Sales have outperformed the total x86 market growth, and there’s little reason to see why this will dramatically change in the near future. To add, perhaps the most important near-term industry view comes from Intel’s own CEO, Pat Gelsinger:

“Competition just has too much momentum, and we haven’t executed well enough. So we expect that bottoming. The business will be growing, but we do expect that there continues to be some share losses. We’re not keeping up with the overall TAM growth until we get later into ’25 and ’26 when we start regaining share, material share gains,…”

– CEO Pat Gelsinger, Evercore ISI Conference

There you have it. The above response was specifically to an analyst question on AMD and the data center business. I don’t have a strong opinion on Intel’s stock and for what it’s worth but it looks like a strong value opportunity by itself. I really like Pat Gelsinger who brings both technical engineering experience and proven public-company leadership as CEO of VMWare. Even if there’s a turnaround, it’s not going to happen soon. AMD’s rapid PC/Desktop adoption in 2019, for instance, preceded Enterprise and Semi-Custom expansion by a good 12-18 months. The non-consumer verticals take time to switch ship as they have to plan with non-chip infrastructure and highly complex systems in mind.

The Value Dislocation

Now, my bullish theory is hard to quantify given the macro uncertainty ahead, but I do think the market has been predominantly in first-order macro thought since the start of this year. To make my point, let’s just look at price action vs correlation for SOXX (semiconductor industry ETF) and AMD.

Correlation

Correlation (AMD vs SOXX) (Koyfin)

Point your eyes to the green highlighted chart at the bottom. AMD’s fundamentals have been driven by business execution and the growth of market share in the previous years. Before 2022, AMD’s 21-day correlation with the semiconductor industry (the SOXX ETF) oscillated between 0.5 and 1, averaging a 0.7 correlation.

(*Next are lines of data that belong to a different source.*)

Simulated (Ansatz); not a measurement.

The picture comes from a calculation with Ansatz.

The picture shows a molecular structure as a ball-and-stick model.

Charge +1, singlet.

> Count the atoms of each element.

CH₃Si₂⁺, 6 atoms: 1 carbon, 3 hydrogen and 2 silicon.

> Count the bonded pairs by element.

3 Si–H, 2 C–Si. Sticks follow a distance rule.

As macro became most of the dominating story in 2022, the correlation between AMD and SOXX substantially increased, averaging in the 0.9+ range. This leads me to believe that market participants and the money that ought to move the stocks aren’t being influenced by single-stock fundamentals as much as they used to. As a result, we have a dislocation – one that presents a good opportunity for long-term investors.

US-China Tensions

The recent US sanctions against China on Artificial Intelligence chip sales from NVIDIA and AMD are likely a sizeable contributor to recent selloffs. Most AI workloads rely on parallel-processing computations, those primarily facilitated by GPUs. That said, CPUs play an important complementary role, with use-case designed architecture that syncs with GPUs in order to extract optimal AI performance.

NVIDIA logically should take harder hits on such restrictions, which they remarked as a $400m hit to annual sales, while AMD mentioned that their impact from recent restrictions would be minimal. Regardless, increasing US-China tensions amidst a difficult geopolitical climate will remain a heightened downside risk for the entire semi-industry, with AMD’s key partner TSMC in contested territory.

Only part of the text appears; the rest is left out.